STU Debate Society Argues its Way to Second-Place Finish at Dalhousie Invitational
The St. Thomas University Debate Society argued its way to a second-place finish at the Dalhousie University Invitational—the best placement for the student-led group since its revival in 2017.
Alexandre Silberman, a second-year student from Burlington, VT, and Victoria Young, a first-year student from Winnipeg, MB, represented STU as debaters at the event, while Sayan Chatterjee, a fourth-year student from New Delhi, and Jessie Cross, a first-year student from Middle Arm, NL, competed in the public speaking rounds where Cross placed in the top six.
“No one really expected us to break into the semis and then advance to the finals,” Silberman said. “We didn’t set any expectations. We went into the competition with confidence and took it one round at a time.”
The competition, which used Canadian Parliamentary style debate, had five regular rounds. The top four teams advance to the semifinals with the winners of those debates squaring off in the championship round.
At the Dalhousie Invitational, the STU group was pitted against teams from Memorial University, Mount Allison University, Saint Mary’s University, and the host Dalhousie. In each debate, the university representing the government brings its own case and the opposition has 15 minutes to prepare its argument before delivering a seven-minute speech.
“You have to come up with your whole speech on the spot,” Silberman said. “It’s a format of debate that’s really modeled after the actual system used in government. When people think of debate they often think it’s just a back and forth with people cutting each other off, but for us it’s very civil, very structured, and it’s all about constructing really good arguments.”
Some of the cases argued involved creating a media subscription tax credit to encourage individuals to subscribe to newspapers, banning fighting in hockey, and giving individuals sentenced to life in prison the option to opt for the death penalty instead.
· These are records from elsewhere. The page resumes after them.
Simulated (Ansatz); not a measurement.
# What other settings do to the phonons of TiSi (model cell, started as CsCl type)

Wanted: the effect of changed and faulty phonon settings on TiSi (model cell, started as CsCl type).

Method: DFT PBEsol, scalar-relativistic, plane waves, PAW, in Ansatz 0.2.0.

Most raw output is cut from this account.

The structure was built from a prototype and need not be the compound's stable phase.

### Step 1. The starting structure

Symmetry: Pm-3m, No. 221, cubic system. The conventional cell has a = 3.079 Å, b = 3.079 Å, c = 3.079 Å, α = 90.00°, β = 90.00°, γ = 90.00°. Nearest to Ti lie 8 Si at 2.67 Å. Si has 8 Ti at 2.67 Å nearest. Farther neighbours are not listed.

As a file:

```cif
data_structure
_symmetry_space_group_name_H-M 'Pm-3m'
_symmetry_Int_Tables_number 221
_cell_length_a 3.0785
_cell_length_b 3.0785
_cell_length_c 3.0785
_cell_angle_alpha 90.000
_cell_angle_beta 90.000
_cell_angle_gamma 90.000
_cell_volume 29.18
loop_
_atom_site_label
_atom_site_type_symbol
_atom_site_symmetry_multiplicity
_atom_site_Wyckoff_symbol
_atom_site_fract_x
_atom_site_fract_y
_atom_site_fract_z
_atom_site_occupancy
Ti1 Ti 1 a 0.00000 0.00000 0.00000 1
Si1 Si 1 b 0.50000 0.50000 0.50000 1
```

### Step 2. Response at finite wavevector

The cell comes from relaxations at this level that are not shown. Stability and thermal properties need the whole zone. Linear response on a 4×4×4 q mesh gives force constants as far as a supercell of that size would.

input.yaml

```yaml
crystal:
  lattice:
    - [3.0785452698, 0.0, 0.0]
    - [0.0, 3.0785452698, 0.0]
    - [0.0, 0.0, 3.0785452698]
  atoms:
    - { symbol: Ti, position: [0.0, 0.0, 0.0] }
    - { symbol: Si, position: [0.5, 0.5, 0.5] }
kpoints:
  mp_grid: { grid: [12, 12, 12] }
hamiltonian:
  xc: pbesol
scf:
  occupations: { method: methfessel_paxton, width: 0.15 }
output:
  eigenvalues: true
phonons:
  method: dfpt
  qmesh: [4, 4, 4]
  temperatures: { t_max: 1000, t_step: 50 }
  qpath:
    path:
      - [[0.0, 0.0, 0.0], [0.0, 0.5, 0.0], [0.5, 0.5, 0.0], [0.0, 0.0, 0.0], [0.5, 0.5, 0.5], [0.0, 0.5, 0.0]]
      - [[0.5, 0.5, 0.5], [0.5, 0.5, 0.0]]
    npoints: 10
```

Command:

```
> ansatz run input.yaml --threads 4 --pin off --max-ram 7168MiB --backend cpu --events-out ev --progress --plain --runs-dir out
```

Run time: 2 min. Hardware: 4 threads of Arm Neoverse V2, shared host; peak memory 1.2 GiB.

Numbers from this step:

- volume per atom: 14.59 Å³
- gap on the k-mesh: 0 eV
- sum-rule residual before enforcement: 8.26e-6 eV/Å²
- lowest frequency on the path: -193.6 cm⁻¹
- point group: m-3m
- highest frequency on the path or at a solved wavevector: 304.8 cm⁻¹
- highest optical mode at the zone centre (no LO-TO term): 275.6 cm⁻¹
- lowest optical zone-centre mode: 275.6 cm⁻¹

The event at Dalhousie, along with competitions attended at St. Francis Xavier, Mount Allison, and McGill, served as preparation for the upcoming Atlantic Championships hosted at Memorial University, March 1-3.
“Debate competitions are great at developing communication skills, learning how to properly construct an argument, and being able to think clearly through an argument to have constructive dialogue,” Silberman said.
“This last competition has put us on the map. We’re an up and coming society. We have a lot of momentum heading into the Atlantic Championships, so I’m excited to see where we place.”